The Florida Legislature's research office will not submit an updated financial impact statement on the potential ramifications of deregulating the state's electricity market amid the legal battle over an advocacy group's ballot proposal.
The Financial Impact Estimating Conference, a committee within the state's Office of Economic and Demographic Research that examines the financial effects of proposed constitutional amendments, told Attorney General Ashley Moody on Aug. 12 that it would not submit an update to its findings on what would happen if Florida opened its wholesale and retail electricity markets to competition and redesigned a new electricity market system.
As part of her petition to the Supreme Court of Florida to determine whether the proposed ballot question is legally sound, Moody had asked the committee to submit an update to its March 2019 report on the proposed ballot initiative in light of a new law regarding potential constitution changes. Under the law, instead of just looking at changes to revenues or costs to local and state governments, the Financial Impact Estimating Conference would also have to assess the estimated economic impact on the state and local economy and the overall impact to the state budget.
Because the proposed ballot question was filed before Gov. Ron DeSantis enacted the law, the Supreme Court of Florida gave the committee 20 days to submit a new report that complied with the current law if the group wanted to, said Amy Baker, the coordinator for the Office of Economic and Demographic Research. But Baker said her team concluded that was not enough time.

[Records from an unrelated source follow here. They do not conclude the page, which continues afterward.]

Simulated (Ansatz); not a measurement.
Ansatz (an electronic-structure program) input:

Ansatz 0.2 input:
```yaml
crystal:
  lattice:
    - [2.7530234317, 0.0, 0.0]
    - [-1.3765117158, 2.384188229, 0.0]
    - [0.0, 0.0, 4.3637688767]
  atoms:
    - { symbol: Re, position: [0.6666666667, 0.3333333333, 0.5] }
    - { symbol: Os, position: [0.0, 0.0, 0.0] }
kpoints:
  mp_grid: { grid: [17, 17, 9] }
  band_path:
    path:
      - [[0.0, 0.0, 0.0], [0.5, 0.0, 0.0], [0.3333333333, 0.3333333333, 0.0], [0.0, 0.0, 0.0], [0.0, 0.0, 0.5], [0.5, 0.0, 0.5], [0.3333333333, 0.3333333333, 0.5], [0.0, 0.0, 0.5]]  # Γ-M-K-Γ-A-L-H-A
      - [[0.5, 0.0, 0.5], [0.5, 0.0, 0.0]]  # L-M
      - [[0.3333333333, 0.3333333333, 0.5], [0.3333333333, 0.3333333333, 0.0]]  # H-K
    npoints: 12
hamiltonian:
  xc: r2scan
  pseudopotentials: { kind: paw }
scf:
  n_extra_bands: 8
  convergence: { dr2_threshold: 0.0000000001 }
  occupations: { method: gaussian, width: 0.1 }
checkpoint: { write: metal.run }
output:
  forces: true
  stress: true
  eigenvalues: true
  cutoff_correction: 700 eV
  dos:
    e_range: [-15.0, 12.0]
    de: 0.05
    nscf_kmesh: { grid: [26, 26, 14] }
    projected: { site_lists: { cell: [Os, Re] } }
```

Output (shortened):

"Even though they granted us an additional 20 days, that was not enough time to do a full-blown economic analysis," Baker said in a phone interview with S&P Global Market Intelligence. "The new law says that you have 75 days to do the review, and we felt like there wasn't anything we could do within a 20-day period, when the clock was already running, that would be meaningful."
Citizens for Energy Choices, the organization behind the proposal, is gathering signatures for Floridians to vote on whether to allow utility customers "the right to choose their electricity provider and to generate and sell electricity." The proposed amendment would require the Florida Legislature to adopt legislation, effective June 1, 2025, that opens wholesale and retail electricity markets to competition.
At the same time, investor-owned utilities would be limited to building, operating and repairing transmission and distribution systems and would have to sell their generation assets. Moody and several utilities, including NextEra Energy Inc.'s Florida Power & Light Co. and Duke Energy Corp.'s Florida subsidiary, have spoken out against the initiative.
Citizens for Energy Choices needs more than 776,000 valid signatures, or 8% of the votes cast in Florida's 2016 general election, for the proposal to be included on the November 2020 ballot. So far, the group has approximately 386,604 signatures. The group must have its required signatures by Feb. 1, 2020.
In its earlier findings, the Financial Impact Estimating Conference said the financial effect from market deregulation "is unknowable until the Legislature acts," though there would be significant costs to state and municipalities to transition to a fully operational system.
"The cost of purchasing electricity by governments may be higher or lower, depending on changes in charges for electricity resulting from the amendment," the committee said. "As currently administered, several government revenues would be reduced, but the legislative response to these effects is unknown."
Oral arguments on Citizens for Energy Choices' proposal will be held on August 28. Baker said the short turnaround for a new financial impact statement might have been because of the upcoming court hearing and the fact that all parties have already filed briefs on the matter. However, the court was understanding about the Financial Impact Estimating Conference declining to do another review.
"They were very nice about it," she added.